Most of the demolition will take place in Flint. The total number of houses set for demolition is 2,415, including 2,265 in Flint, 94 percent of the proposed program.
“There are about 7,000 households that sit next to these public blighted properties,” says Michael Freeman, executive director of the GCLBA. “If you do the math, there are about three people per household, so that's 21,000 people who are adversely affected by blighted structures in the city. That's roughly one-quarter of the population of a city that must deal with these properties.”
The goal of the project is to uplift the households located near the blighted houses. This project is expected to increase property values for the houses near blighted properties by 4.2 percent and decrease the abandonment in these communities by 2.5 percent.
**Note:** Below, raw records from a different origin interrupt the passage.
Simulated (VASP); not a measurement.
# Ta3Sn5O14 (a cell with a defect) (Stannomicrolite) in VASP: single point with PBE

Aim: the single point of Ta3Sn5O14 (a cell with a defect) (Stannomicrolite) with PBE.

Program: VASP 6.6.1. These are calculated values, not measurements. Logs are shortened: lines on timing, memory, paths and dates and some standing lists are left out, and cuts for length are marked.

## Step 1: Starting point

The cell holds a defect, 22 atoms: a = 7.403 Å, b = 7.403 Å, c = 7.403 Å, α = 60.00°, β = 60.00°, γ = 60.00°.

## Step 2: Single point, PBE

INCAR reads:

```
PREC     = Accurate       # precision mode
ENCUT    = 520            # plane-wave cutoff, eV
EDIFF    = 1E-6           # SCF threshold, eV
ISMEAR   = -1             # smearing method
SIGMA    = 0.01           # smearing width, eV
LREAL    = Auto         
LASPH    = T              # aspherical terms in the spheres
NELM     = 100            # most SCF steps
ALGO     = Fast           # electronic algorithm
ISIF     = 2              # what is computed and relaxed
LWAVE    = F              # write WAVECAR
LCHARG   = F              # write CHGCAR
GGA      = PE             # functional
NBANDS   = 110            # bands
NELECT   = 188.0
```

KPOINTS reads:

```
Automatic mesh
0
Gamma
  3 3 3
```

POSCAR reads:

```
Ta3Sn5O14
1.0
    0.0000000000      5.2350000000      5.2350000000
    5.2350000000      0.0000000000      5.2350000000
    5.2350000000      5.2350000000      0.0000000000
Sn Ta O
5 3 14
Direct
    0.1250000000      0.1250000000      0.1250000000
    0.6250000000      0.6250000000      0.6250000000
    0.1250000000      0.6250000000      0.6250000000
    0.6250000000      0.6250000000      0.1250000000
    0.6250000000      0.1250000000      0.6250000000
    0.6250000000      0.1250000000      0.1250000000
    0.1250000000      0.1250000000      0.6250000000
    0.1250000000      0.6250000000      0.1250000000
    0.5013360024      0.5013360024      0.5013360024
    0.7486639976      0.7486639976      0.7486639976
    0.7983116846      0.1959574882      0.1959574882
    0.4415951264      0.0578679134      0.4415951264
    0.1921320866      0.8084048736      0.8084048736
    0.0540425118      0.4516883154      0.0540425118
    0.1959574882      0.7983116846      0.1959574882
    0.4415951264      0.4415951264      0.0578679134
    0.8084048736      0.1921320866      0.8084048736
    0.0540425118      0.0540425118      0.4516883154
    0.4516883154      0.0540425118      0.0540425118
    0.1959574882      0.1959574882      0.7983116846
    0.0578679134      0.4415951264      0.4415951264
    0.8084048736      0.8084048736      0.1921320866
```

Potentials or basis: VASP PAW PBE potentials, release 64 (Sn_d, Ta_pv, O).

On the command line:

Freeman says he hopes to demolish 500 homes by the end of the year. In 2023 and 2024, he says the organization plans to demolish 1,000 homes respectively. The land bank will select structures for demolition by using various criteria such as the rate of the building's decay and the sturdiness of its structure. It is also taking input from residents and the local governments.
“All these expenditures have to be completed by no later than 2026,” he says. “That's the federal grant period for completion. However, we would love to be able to do this in three years.”
During the demolition process, the authority says it will provide the city with the tools to identify privately-owned homes that need to be repaired or demolished.
The cost of the project will be split among three different entities. Flint will pay $16 million, while the county will pay $8 million and $21.3 million in grants will come from the state of Michigan and the Mott Foundation, a Flint-based nonprofit.
The GCLBA is undergoing a procurement process for demolition contractors in the area. Freeman says the organization will rely on various minority or female-owned businesses to demolish the homes in the program.
The GCLBA recently completed a similar demolition project which began in 2014, was completed in 2020 and cost $67.5 million, Freeman says. The organization demolished more than 4,000 homes in Flint during that period.